Sunday, December 18, 2011

Song in the Night

"All Your breakers and Your waves have rolled over me." - Ps. 42:7

That's what fear - that's what panic - that's what depression - looks like.  It's overwhelming, suffocating, destructive.  

King David struggled with these feelings on a regular basis.  He spent a lot of his youth running from the wrath of a royal madman obsessed with not losing his kingdom - to the point of living in caves even.  Even after he came to power, there were times when his life was horrible.  One of his sons raped his daughter, another killed the son who did it, and a third son tried to lead a coup take his kingdom away from him by force.  Talk about stress!  

Photo (via Google Images) :
http://allworldbest.blogspot.com/2011/12/ocean-waves.html
Read any of the psalms written by him (some weren't) and they will usually talk about the tumult he experienced inside.  Most were prayers.  Of those, most started out with some version of "God? Where ARE You??"  Then a whole litany of complaints - David didn't hold anything back. No "speaking in faith" for him! at least, not the way that folks today think of it. He was honest.  Brutally honest! Near the end, though, he would usually speak to his soul and tell it to remember God's goodness, to remember all the wonderful things He'd done for His people, to take heart from this, to remember to be grateful and to praise Him.  Over and over again we can see him struggling to believe in what were sometimes horrific circumstances - betrayal, loneliness, despondency, and waiting for God to do something when it seemed like the heavens were made of bronze. 

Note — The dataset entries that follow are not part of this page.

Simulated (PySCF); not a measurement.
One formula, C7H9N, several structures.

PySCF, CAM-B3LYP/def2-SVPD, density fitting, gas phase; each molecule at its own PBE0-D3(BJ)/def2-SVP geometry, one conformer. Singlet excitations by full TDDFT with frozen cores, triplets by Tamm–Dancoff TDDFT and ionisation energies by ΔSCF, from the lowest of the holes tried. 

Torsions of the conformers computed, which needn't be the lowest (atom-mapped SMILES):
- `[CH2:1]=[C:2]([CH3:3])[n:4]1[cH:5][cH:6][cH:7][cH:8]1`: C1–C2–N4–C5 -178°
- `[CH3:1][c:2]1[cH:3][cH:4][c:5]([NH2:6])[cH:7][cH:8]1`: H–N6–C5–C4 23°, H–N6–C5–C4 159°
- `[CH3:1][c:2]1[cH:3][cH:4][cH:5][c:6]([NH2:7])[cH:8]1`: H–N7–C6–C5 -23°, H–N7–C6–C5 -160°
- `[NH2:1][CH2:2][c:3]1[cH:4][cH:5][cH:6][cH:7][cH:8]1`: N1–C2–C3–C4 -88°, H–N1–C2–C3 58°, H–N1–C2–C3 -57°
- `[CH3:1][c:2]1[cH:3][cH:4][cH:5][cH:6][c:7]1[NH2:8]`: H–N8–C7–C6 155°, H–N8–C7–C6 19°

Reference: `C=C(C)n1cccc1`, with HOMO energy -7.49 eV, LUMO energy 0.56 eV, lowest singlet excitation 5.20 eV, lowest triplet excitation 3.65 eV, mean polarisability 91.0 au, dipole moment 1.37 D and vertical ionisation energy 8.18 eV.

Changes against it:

I quoted Psalm 42:7 at the beginning of this post.  Verse 8 says this:  "The Lord will command His lovingkindness in the daytime - and in the night His song will be with me, a prayer to the God of my life." The "song in the night" has come to me so many times as I have wrestled with God in the wee hours of the morning, wondering why this or that situation had to happen, whether things will ever be better, if I'll ever see the light of day in my heart again.  Everyone has times like that.  The "song" might have minor chords in it - at first - it's okay. The important thing, I believe, is to lift up whatever thoughts I have to God.  No matter what they are.  The important thing is that I talk to Him.  Even if I doubt.

David goes on to say that he would continue to be honest with God, to ask Him why He has forsaken him - and then after this outburst of emotion, he begins to ask himself why he is so disquieted.  He encourages himself to hope, to trust, to rest in God.  

The rest can't come for me unless and until I am honest with Him.  When my heart is heavy with grief or fear or depression, the singing isn't possible until the fists go into the pillow, until the shoulders heave with sobs, and the knowledge comes - usually afterward - that even at those times, He is holding me and letting me be who I am, feel what I feel, and that loves me in spite of it all.  

That kind of song is worth more than all the ones borne of denial and duty.  It is the song of Love.